Asphalt Nature

By Yu Rainie Liu (Art and Theatre Management & Production, The Hong Kong Academy for Performing Arts), José Pino (Electroacoustic Composition/Guitar, Zurich University of the Arts), Xinyun Juliana Zhu (Choreography/Dance, The Hong Kong Academy for Performing Arts)

Intro

In the vicinity of the subconscious emerged the idea of a project centred on the development that has overrun nature, without realizing the result that has led us to coexist with this misunderstanding. The purpose of stopping this problem is reflected in very small groups of reflection. Still, this does not transcend towards a solution but is drowned in disassociation, the will extinguished by the need to survive.

Concept

The city as natural environment is quite normal to us. A woman with white dress seems to fall asleep in a green woven cage. What does she represent? Is this an art installation? Or is it performative art? When you hear breathing coming out in an unstable melody, you find that this woman is starting to tell her story. She tries to stand up but falls down again and again. Her body energy seems to be transmitting some kind of information. Is she bound by this green? Or is it her umbilical cord? Is she struggling? Or is she standing up with the power of green? In the falling, in the noise, in the insistence, she suddenly entered a phantom of architectures. Everything is disharmonious—the overtones, the body curves and the architectural forms indicate that there seems to be some kind of uneasiness, some kind of uncertainty and even some kind of crisis. She carefully passes through these buildings and consequently rushes into the crowd, but she still has nothing to rely on. What is she looking for? What is she telling us? Why does she return to the place where everything started in such a state of uneasiness—even if she is free of any restraint at this moment? Finally, we can see such a picture: in the darkness, the lights of high-rise buildings seem to illuminate the city and the natural world of the city. She, the woman in white, disappears in the city, leaving endless thinking.

Process

Inspired by the relationship between nature and urbanity, the choreographer attempts to interpret the past and the present, the development and destruction, from the physical and rhythmic perspective of space and time, by looking back at the asphaltic and architectural city, compared with some past places we stayed. In the ideational beginning, there are several movement motivations: the meaning of energy, the duration of movement, the effort of struggling, the angle of falling. The movements form visual images that establish symbolic meaning for the audience. When the audience capture the simple information of green, architecture, woman, falling, struggling, their imagination starts to create the connections intended by the creators. In the production process, the use of movement balance, abstract meaning and unstable rhythm was a challenge for the choreographer. She had to question the very need of rhythm in the dancer’s movement, and if the rhythm should be translated into duration and speed. As a kind of site-specific artwork, we keep adjusting till the last movement adapts to this surrounding with our artistic expression and combining structural improvisation with live music, which is a kind of risk.

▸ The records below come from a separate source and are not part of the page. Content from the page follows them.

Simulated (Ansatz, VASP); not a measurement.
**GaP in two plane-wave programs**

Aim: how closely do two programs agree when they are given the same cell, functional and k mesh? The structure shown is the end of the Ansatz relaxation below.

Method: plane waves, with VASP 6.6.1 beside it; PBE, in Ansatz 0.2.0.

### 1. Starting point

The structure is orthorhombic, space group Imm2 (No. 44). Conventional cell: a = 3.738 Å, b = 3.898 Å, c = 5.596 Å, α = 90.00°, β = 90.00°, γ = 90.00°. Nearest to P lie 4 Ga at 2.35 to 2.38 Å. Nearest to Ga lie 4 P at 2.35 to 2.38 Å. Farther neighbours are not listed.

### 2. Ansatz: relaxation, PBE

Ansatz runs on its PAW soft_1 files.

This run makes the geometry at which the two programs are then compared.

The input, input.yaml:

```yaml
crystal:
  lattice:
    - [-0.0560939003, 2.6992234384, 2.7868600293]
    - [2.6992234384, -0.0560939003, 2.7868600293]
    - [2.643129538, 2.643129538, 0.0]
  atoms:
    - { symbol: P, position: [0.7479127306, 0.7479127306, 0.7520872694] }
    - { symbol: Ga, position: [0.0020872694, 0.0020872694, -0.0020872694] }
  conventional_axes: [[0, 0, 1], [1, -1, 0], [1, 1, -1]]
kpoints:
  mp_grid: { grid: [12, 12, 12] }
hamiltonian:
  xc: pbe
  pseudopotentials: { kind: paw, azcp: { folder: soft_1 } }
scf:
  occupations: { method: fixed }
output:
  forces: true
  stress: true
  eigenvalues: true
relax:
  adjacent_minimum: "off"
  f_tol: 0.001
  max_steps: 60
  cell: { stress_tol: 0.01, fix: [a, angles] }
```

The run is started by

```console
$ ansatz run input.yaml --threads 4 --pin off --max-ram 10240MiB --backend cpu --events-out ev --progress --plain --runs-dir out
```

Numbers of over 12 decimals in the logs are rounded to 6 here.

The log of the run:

To read more about this group’s work process, please click here to read their portrait A day with….

Result/State of play

The soundscape was gathered exploring the twists and turns of downtown Hong Kong, just as a photographer would, but in this case with a recorder and microphone that will serve as a witness, as a listener, which will take shots, will be the observer.

The sound captured in the city of Hong Kong is one of the main materials on which we worked together with the dance in a process of dance-sound-experimentation, where the process is not necessarily worked as “subject-countersubject”. Without being carried away, it transforms, it changes its character, behaves like an organic body, which seeks to be part of a whole and not an individual thought.

Music will then be a game about structure, experimentation, improvisation, the art of feeling and live plenitude of the present moment.

This concept served as an archetype to build the music presented at the Kai Tak Campus Baptist University of Hong Kong along with the dance, in a wonderful experience on the organic envelope of the spontaneous transformation of the material, which served as a bridge to communicate a reflection on how nature will hear the human activity.